Here's another (extreme) example. Research showed that children in orphanages where there is limited staff, suffer from growth deprivation and other developmental delays without sufficient touch. That lack of human touch, utter abandonment and worse had led to severely delayed mental, physical and emotional development.
In a separate study, they were looking at children; preschoolers on playgrounds from Paris and Miami. In France the parents were seen positively touching their kids more than the study group in Florida and they noticed that the kids in Paris were less aggressive both verbally and physically with each other than the kids in Miami.
But it's not just children who need touch, it's everyone. Physical touch helps us heal, it gives us positive energy and connects us with others.
Hearing, seeing, smelling are the senses we think of in the context of our own survival. Rarely would we add our sense of touch to that list. Somehow this crucial sense of ours has been underestimated for a long time. But the truth is that physical touch is important and among our most basic of human needs.

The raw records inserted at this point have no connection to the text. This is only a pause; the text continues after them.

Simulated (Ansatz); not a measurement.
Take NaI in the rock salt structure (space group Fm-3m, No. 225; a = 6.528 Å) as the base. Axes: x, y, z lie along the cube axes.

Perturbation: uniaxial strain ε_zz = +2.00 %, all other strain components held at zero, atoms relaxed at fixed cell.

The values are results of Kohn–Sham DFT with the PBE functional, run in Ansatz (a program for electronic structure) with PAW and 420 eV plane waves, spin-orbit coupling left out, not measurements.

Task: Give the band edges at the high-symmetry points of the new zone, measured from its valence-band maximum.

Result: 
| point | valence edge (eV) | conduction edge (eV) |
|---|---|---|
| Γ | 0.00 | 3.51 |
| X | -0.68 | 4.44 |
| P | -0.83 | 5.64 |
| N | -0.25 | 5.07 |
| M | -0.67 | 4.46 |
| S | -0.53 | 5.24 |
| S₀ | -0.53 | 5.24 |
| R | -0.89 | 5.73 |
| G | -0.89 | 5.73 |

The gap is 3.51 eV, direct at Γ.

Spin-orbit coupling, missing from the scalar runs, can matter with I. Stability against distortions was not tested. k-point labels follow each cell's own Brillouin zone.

We spend a lot of time on our gadgets and that's totally your business but it has taken away from situations where touch could be involved. Be it family, friends or lovers, touch is such a important part of being a human. And I totally understand that not all are as touchy feely as I am, there are people and situations where I avoid touchiness too.
But because touch is such a fundamental human need we should pay attention to how we receive and give it.
Just the physical act of a kind and warm touch lowers our blood pressure and releases the “love hormone,” oxytocin. And in intimate relationships touch can increase intimacy and relationship satisfaction.
The fact is that, as human beings, we need touch. It helps us feel better in endless number of ways.
Maybe hug a friend today, and if they're not a hugger, pat them on their back and respect their privacy and personal space.
It is vital to be warmly embraced, included and incorporated. Young, old, married and single, we all need the powerful, life-giving human connection of touch.